Re: [PATCH 0/2] x86/intel_rdt and perf/x86: Fix lack of coordination with perf

From: Reinette Chatre
Date: Fri Aug 03 2018 - 14:39:13 EST


Hi Peter,

On 8/3/2018 8:25 AM, Peter Zijlstra wrote:
> On Fri, Aug 03, 2018 at 08:18:09AM -0700, Reinette Chatre wrote:
>> You state that you understand what we are trying to do and I hope that I
>> convinced you that we are not able to accomplish the same by following
>> your guidance.
>
> No, I said I understood your pmc reserve patch and its implications.
>
> I have no clue what you're trying to do with resctl, nor why you think
> this is not feasible with perf. And if it really is not feasible, you'll
> have to live without it.

I can surely provide the details on what we are doing with resctrl and
elaborate more on why this is not feasible with the full perf kernel API.

In summary:
Building on top of Cache Allocation Technology (CAT) we load a portion
of memory into a specified region of cache. After the region of cache
obtained its data it (the cache region) is configured (via CAT) to only
serve cache hits - this pre-loaded memory cannot be evicted from the
cache. We call this "cache pseudo-locking" - the memory has been
"pseudo-locked" to the cache.

To measure how successful the pseudo-locking of the memory is we can use
the precision capable performance events on our platforms: start the
cache hits and miss counters, read the pseudo-locked memory, stop the
counters. This measurement is done with interrupts and hardware
prefetchers disabled to ensure that _only_ access to the pseudo-locked
memory is measured.

Any additional code or data accessed either by the counter management or
even by the loops reading the memory itself can contribute to cache
hits/misses measured for that instead of the memory we are trying to access.
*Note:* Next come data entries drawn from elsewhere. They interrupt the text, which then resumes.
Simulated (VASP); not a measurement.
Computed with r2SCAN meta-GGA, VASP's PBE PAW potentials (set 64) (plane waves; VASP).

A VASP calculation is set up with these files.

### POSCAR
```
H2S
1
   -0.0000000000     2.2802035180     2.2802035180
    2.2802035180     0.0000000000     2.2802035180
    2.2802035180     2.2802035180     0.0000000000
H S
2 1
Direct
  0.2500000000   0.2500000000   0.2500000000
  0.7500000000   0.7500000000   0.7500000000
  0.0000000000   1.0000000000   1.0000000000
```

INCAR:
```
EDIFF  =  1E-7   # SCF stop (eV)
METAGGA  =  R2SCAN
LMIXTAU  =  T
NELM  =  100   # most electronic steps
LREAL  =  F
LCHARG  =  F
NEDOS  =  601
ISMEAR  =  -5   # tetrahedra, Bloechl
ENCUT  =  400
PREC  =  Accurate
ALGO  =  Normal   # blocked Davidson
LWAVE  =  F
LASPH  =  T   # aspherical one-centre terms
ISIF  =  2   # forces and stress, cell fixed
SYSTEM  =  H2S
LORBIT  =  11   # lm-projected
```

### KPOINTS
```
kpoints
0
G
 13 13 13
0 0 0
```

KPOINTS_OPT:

Even within the current measurement code we had to take a lot of care to
not use, for example, pointers to obtain information about the memory to
be measured. The information had to be local variables.

Looking at if we were to build on top of the kernel perf event API
(perf_event_create_kernel_counter(), perf_event_enable(),
perf_event_disable(), ...). Just looking at perf_event_enable() -
ideally this would be as lean as possible to only enable the event and
not result in itself contributing the the measurement. First, the
enabling of the event is not as lean to fulfill this requirement since
it executes more code after the event was actually enabled. Also, the
code relies on a mutex so we cannot use it with interrupts disabled.

We have two types of customers of this feature: those who require very
low latency and those who require high determinism. In either case a
measured cache miss is of concern to them and our goal is to provide a
memory region for which the number of cache misses can be demonstrated.

Reinette